Google DeepMind researchers have unveiled PaliGemma, a new open-source vision-language model (VLM) that demonstrates strong performance across a wide range of visual and language tasks despite its relatively small size.
Read the full paper here
The 3-billion parameter model, which combines a SigLIP vision encoder with a Gemma language model, achieved results on nearly 40 diverse benchmarks including standard VLM tasks as well as more specialised challenges in areas like remote sensing and image segmentation.
PaliGemma excels in tasks like image captioning and video understanding, often outperforming larger models. Its architecture supports multiple input images, making it ideal for video clips and image pairs. It achieves top results on benchmarks like MMVP and Objaverse Multiview without task-specific fine-tuning.
Key design choices include a prefix-LM training objective for bidirectional attention, fine-tuning all model components together, a multi-stage training process for increasing image resolution, and curated diverse pretraining data.
The team also conducted extensive ablation studies to analyse the impact of various architectural and training choices. They found that longer pretraining, unfreezing all model components, and increasing resolution all contributed significantly to PaliGemma’s capabilities.

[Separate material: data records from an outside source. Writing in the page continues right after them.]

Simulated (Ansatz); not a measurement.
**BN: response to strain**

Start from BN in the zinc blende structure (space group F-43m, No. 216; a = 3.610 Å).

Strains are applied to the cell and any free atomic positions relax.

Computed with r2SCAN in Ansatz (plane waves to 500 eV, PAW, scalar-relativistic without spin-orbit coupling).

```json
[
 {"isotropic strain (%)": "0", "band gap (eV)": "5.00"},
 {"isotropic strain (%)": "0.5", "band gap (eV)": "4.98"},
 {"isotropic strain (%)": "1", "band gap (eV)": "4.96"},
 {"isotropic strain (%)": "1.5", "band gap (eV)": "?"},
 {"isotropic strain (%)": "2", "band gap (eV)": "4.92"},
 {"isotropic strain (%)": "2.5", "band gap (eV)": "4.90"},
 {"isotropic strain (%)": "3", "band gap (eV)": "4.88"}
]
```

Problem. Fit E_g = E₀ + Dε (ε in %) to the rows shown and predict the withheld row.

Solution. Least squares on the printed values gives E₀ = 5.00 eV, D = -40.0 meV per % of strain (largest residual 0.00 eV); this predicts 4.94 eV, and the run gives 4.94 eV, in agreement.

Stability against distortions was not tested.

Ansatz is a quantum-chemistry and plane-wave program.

By releasing PaliGemma as an open base model without instruction tuning, the researchers aim to provide a useful starting point for further research into instruction tuning, specific applications, and clearer separation of base models and fine-tunes in VLM development.
The strong performance of this relatively small model suggests that carefully designed VLMs can achieve state-of-the-art results without necessarily scaling to enormous sizes, potentially enabling more efficient and accessible multimodal AI systems.